Please use this identifier to cite or link to this item: https://www.um.edu.mt/library/oar/handle/123456789/25300
Title: What is it like to be a (digital) bat?
Authors: Gualeni, Stefano
Keywords: Philosophy -- Introductions
Nagel, Thomas, 1937-
Video games
Video games -- Design
Ontology
Subjectivity
Issue Date: 2011-04-07
Citation: Gualeni, S. (2011). What is it like to be a (digital) bat?. Philosophy of Computer Games Conference, Athens.

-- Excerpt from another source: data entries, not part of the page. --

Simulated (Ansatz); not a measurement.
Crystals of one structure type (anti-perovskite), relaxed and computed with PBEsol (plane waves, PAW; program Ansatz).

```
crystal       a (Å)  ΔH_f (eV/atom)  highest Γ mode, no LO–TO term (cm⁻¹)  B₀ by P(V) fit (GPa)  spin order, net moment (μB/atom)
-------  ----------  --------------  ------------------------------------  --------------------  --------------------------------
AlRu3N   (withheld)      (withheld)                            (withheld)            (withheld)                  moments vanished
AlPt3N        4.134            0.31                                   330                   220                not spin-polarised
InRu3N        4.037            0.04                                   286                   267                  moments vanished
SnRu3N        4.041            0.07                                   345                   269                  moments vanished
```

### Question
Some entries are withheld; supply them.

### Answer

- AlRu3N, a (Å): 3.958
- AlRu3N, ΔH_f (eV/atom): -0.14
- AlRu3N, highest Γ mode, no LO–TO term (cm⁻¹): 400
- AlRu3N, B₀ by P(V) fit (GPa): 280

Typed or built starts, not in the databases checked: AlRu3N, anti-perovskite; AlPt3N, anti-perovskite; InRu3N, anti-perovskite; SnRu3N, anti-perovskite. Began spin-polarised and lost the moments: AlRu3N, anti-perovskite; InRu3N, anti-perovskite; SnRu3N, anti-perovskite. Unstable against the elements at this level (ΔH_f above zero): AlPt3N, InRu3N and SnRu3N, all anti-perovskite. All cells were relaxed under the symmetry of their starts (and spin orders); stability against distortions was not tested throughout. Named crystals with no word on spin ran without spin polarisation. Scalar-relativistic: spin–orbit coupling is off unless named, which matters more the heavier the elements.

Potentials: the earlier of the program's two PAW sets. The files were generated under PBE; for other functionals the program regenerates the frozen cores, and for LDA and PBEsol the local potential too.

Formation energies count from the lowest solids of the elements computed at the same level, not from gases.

Abstract: Could a person ever transcend what it is like to experience and understand the world as a human being? Could humans ever know what it is like to be another entity? In the last century, similar questions about human subjectivity have often been raised within the context of post-metaphysical thinking. In particular, the ones presented at the beginning of this paragraph were tackled from the perspective of philosophy of mind by Thomas Nagel in his 1974 essay What is it Like to Be a Bat? Nagel’s reflections and answers to those interrogatives were elaborated before the diffusion of computers and could not anticipate the cultural impact of a technology capable of disclosing interactive and persistent experiences of virtual worlds as well as virtual alternatives to the ‘self’. This paper utilizes the observations, the theoretical insights and hypothetical suggestions offered in What is it Like to Be a Bat? and Martin Heidegger’s framework for a philosophical understanding of technology as its theoretical springboards. The scope of my reflection is precisely that of assessing the potential of interactive digital media for transcending human subjectivity. The chosen theoretical perspectives lead to the preliminary conclusion that, even if there is no way of either mapping or reproducing the consciousness of a real bat, interactive digital technology can grant access to experiences and even systems of perception that were inaccessible to humans prior to the advent of computers. In this context, Heidegger’s analysis of Dasein is employed in order to define in which specific ways the experience of virtual worlds enables humans to experience and understand previously unattainable aspects of reality. What is it Like to Be a (Digital) Bat? proposes a modal realist perspective, where digital media content is recognized as having an expanding and fragmenting influence on ontology. At a higher level of abstraction, this paper advocates the use of digital technology as a medium for testing, developing and disseminating philosophical notions which is alternative to the traditional textual one. Presented as virtual experiences, philosophical concepts cannot only be accessed without the mediation of subjective imagination, but take an entirely new projective dimension which I propose to call ‘augmented ontology’.